President Claudia Sheinbaum said Tuesday that she asked United States President Joe Biden to provide all U.S. government information about the arrest in the U.S. earlier this year of alleged Sinaloa Cartel leader Ismael “El Mayo” Zambada.
Sheinbaum made the request to Biden during their bilateral meeting on the sidelines of the G20 Summit in Rio de Janeiro, Brazil, on Monday.
“I raised this issue, which has been difficult in the [bilateral] relationship,” she told Mexican broadcaster N+ at the airport in Rio before she boarded a flight to São Paulo to connect to an Aeroméxico flight to Mexico City.
Sheinbaum said she asked Biden for “all possible information” about the arrest of Zambada at an airport near El Paso, Texas, in July, so that the Mexican government can also “evaluate” it.
“I just told him that it would be very important for Mexico to have all the information,” she said before agreeing with a reporter that the U.S. president was “receptive” to the request.
The Mexican government has claimed that the United States government hasn’t been completely transparent about the arrest of Zambada and the events leading up to it.
Zambada claims he was kidnapped in Culiacán, Sinaloa, by Joaquín Guzmán López, a son of convicted drug lord Joaquín “El Chapo” Guzmán Loera, and forced onto a private plane that took him to the Doña Ana County International Jetport in New Mexico.

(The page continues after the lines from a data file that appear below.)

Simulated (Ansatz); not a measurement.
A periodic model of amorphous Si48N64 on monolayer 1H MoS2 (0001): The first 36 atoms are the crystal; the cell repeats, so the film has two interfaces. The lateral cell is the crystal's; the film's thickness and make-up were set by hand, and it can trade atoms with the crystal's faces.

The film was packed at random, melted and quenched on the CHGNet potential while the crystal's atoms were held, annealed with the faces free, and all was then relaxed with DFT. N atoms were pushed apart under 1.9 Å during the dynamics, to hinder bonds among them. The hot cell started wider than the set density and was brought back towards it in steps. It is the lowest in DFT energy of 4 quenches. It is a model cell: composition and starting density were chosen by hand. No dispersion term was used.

Guzmán López, an alleged leader of the “Los Chapitos” faction of the Sinaloa Cartel, traveled to the United States on the same plane and was also arrested in New Mexico.
Former president Andrés Manuel López Obrador claimed in September that United States authorities negotiated with Guzmán López to arrange the delivery of Zambada to U.S. law enforcement.
He said it was “completely irregular” and “illegal” that a person was “kidnapped via an agreement and taken to the United States.”
López Obrador also said that the United States was partially responsible for Sinaloa Cartel infighting that erupted after the arrest of El Mayo.
The U.S. government has denied any involvement in the capture of Zambada, who pleaded not guilty to drug trafficking charges during a brief appearance in a New York City courthouse in September.
Guzmán López pleaded not guilty to drug trafficking and other U.S. charges in Chicago on July 30, five days after his arrest in New Mexico.
He, his brother Ovidio Guzmán López, and Zambada all remain in U.S. custody as they await future court appearances.